Chesapeake Bay Magazine: Here we are at the 400th anniversary of the Jamestown landing, an event to which you and the other members of the Virginia Indian tribes bring a peculiarly unique perspective. I know that there were some among the tribes who objected to joining the official commemoration, at least in part because the federal government has yet to recognize any of the state's Indian tribes. How was the argument settled? And why are the tribes just now seeking recognition?

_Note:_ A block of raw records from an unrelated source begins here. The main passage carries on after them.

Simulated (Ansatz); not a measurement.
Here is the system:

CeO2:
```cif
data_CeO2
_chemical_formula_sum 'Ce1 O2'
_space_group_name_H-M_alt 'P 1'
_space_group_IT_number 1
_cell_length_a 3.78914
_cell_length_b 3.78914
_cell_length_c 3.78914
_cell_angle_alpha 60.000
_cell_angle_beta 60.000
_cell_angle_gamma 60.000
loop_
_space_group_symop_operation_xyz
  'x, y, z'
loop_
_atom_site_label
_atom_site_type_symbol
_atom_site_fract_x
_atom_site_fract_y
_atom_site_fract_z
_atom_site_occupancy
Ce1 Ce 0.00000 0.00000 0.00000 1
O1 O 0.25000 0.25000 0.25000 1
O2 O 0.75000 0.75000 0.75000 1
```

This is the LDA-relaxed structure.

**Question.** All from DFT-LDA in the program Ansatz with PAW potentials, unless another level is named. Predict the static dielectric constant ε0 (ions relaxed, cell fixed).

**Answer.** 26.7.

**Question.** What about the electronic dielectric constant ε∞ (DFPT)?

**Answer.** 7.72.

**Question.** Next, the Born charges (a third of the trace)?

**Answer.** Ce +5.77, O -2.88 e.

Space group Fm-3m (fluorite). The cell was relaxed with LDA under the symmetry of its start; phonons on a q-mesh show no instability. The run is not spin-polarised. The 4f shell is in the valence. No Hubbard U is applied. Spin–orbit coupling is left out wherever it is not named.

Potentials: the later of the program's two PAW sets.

Chief Kenneth Adams: There was no discussion of federal recognition when I was a boy. In the 1970s, though, there were some educational opportunities that became available to the tribes, but when the Virginia tribes applied, as far as the federal government was concerned they didn't exist. So those opportunities were not available. So there was inequality there. The tribes said, we should at least go ahead with state recognition, and they did and the state recognized eight Virginia tribes during the 1980s. Federal recognition seemed a natural progression. If one, why not the other? What we didn't realize was that the process was so cumbersome and so complex; we thought we just had to do the paperwork. But the Bureau of Indian Affairs' process is a nightmare. Can you imagine the federal government passing a law for which compliance takes twenty to thirty years and costs millions of dollars? That's the reality of recognition through the Bureau of Indian Affairs. You have to document your entire history. But many of the documents of the Virginia Indians were destroyed during the Civil War when town records were burned. My folks were here when the English came, but somehow we're not going to make it official that you exist. The only other way was to ask Congress to recognize us. This also seemed as if it should be simple, so we started in earnest in 1999, and we're still not there.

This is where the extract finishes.